KPI’s should be established.
Monitoring the MAP process is an excellent proposal suggested in the report.
A global dispute resolution mechanism and mandatory binding arbitration should be developed, with arbitration available as a pre-MAP appeal avenue.
Deadlines for Competent Authority (CA) requests should be in place, along with penalties for CA if they do not respond timely.
Maintaining confidentiality is critical and should be a primary focus, especially for countries initially adopting this process.
Transparency of independency for Competent Authorities would improve confidence in the process.
Taxpayers should participate in face-to-face meetings to facilitate the process, and a simplified process should initiate MAP assistance.
Precluding taxpayers from using MAP, directly or indirectly giving up their rights, is not acceptable.
Binding arbitration provisions and/or use of a domestic or treaty-based anti-abuse rule should not preclude MAP.
Tax, interest and penalties should be suspended during the MAP process.
The comments on Action 14 are especially critical, as dispute resolution will be a critical factor in ensuring that the BEPS guidelines legislated into law will have consistent, fair and transparent processes to resolve disputes timely and effectively.
The Inland Revenue Authority of Singapore (IRAS) has published an expanded Transfer Pricing (TP) e-Tax Guide (linked herein for reference) that consolidates the four previous TP guides. The Guidance adheres to the TP arm’s length principle, while expanding required disclosures in alignment with the OECD BEPS objectives.
IRAS will adjust profits upwards for understated profits, although no mention is made of downward adjustments.
IRAS welcomes discussions to discuss difficulties in applying the arm’s length principle.
Contemporaneous TP documentation = on or before the tax return due date.
Group level TP documentation includes an organization chart of all related parties transacting with the Singapore taxpayer, the group’s business models and strategies, profit drivers including a list of intangibles and legal owners, business activities and functions of each group member with relevant supply chains, business relationships among related parties and group financial statements for the lines of business involving the Singapore taxpayer.
Entity level documentation includes a list of related parties to whom the local management reports for its operations, number of employees in each department, business models and strategies, contracts/agreements apart from detailed functional and benchmark analyses.
TP documentation exceptions include in-country related party transactions, routine services charged at cost + 5%, APA agreements or de-minimis stated thresholds for transactions and services between related parties.

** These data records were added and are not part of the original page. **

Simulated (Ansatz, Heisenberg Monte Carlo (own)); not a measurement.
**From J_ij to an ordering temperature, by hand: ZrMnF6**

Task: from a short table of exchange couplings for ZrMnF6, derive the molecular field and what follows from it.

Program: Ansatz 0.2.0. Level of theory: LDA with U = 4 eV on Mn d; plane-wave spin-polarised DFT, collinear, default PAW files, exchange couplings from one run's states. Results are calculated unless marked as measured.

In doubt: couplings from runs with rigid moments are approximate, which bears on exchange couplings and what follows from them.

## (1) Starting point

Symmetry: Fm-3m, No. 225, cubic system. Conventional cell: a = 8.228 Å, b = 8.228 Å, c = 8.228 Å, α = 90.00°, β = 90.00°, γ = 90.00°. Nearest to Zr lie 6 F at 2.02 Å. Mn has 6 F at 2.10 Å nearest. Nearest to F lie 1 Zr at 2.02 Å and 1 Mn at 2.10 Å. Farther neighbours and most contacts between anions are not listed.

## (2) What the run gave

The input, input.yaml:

Collaborative engagement methodologies are outlined for the Transfer Pricing Consultation program, by which TP methods and documentation of selected taxpayers will be reviewed. Examples of high risk transactions are included in Section 7.5
Unilateral APAs are not accepted.
APA rollback years are acceptable, generally limited to 2 years.
MAP and APA methodologies are stated, including factors when IRAS will discontinue the MAP or APA process.
Section 16 summarizes updates and amendments of the TP Guidelines.
These guidelines should be reviewed, especially the new TP documentation guidelines as other countries in the APAC region and elsewhere will monitor and possibly adopt similar guidelines.
Portugal has introduced new transfer pricing rules, including the ability to request a unilateral APA, absent a tax treaty between Portugal and the other jurisdiction. KPMG has provided a concise summary for these changes:
Multinationals should consider this new provision to obtain additional certainty re: Portugal’s application of transfer pricing rules. Recognizing that a unilateral APA does not eliminate the risk of double taxation, this opportunity should be reviewed within the context of the global tax risk framework.
KPMG has published an informative and timely publication reviewing strategies for the use of unilateral, bilateral and multilateral Advance Pricing Agreements (APA’s), with a detailed focus on recent APA developments in Turkey. The KPMG publication cites the OECD’s June 2013 report “A Step Change in Tax Transparency” prepared for the G8 Summit. The KPMG and OECD reports are referenced herein for review.
The KPMG report is a valuable reference, providing strategic insight into using unilateral, bilateral and / or multilateral APA’s globally with a specific focus on Turkey. The report includes chapters on Transfer Pricing in Turkey, Global APA Trend, Opportunities that APA Offers, When Should You Pursue an APA and the APA Process in Turkey. The OECD report provides additional input on the exchange of information which is especially valuable against the backdrop of OECD’s recent request for guidance.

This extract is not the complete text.